CBRE’s quarterlysurvey (Q1 2013), which tracks the top 10 most expensive prime global retail markets, reveals that strong demand from international retailers, coupled with a modest supply pipeline, has lead to record-high prime rental rates. Leading the pack, Hong Kong continues to rank in a rental class distinctly above its global peers, recording prime rates during Q1 2013 at €36,351per sq m per annum.

While markets such as Hong Kong, New York, London and Paris did not record increases in prime rents this quarter, these cities have exhibited resilience due to international retailers continued longer-term strategic expansion strategies which feature a distinct preference for prime space in the best locations in these markets.

Ranking as the second most expensive global retail market, New York City (€24,944per sq m per annum) welcomed several new national and global retailers in 2012 that were attracted by the market’s strong international tourism features. The pipeline for new retail space in New York is low. However, a significant amount of supply is available along Fifth Avenue between 49th and 59th Street.

Europe’s prime retail markets of London (€8,843per sq m per annum)and Paris (€8,820per sq m per annum) are holding steady largely due to scarcity of supply and correspondingly high prime rent levels. As witnessed in Hong Kong, many new retailers to the Central London market have been forced to consider alternative locations. This is most apparent on Bond Street, where retailers have looked to alternative locations in Mayfair. Examples include the fashion retailer Oscar de la Renta, which has now opened a 185 sq m store on Mount Street, with Celine also taking a 740 sq m unit a few doors down. The openings represent the first UK store for each.

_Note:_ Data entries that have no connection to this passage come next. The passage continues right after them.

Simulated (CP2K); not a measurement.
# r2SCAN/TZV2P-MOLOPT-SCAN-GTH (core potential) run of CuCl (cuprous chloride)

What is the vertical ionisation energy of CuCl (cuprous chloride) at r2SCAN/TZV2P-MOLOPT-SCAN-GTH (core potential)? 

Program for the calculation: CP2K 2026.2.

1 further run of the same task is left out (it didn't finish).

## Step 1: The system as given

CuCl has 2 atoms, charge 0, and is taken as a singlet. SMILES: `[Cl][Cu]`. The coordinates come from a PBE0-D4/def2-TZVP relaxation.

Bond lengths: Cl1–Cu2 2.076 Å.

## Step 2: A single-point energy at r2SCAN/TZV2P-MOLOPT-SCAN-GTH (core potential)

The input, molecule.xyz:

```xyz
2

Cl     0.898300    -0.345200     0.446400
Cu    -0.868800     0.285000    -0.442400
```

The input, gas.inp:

“Contrary to global trends where despite declining economic indicators, prime retail rents have increased in the past year due to limited supply, prime rents in Budapest have remained stable at the €1020 per sq m per annum level as there have not been many new retailers entering the Hungarian market and we rather see optimilisation of operating costs that result in a slight decreasing push on even prime rents. Thus Budapest  retail can easily be seen as a bargain on an even pan-European level when it comes to quality space and this creates a true opportunity for new brands to secure prime locations in a market that seems to have reached bottom and is set to rebound in the coming years, albeit slowly.” – Anita Csörgő Head of Retail at CBRE Budapest added.

Raymond Torto, Global Chief Economist, CBRE, commented: “Prime retail rents across the most expensive global markets have held firm against a backdrop of scarce supply and preference for prime space. Despite subdued retail sales growth and strained consumer sentiments, international retailers remain focused on long-term growth strategies that have resulted in store expansions across many key global markets such as New York, London and Moscow. However, at the current high levels, retailers are considering “off” prime or secondary locations and showing a reluctance to pay record high rates.”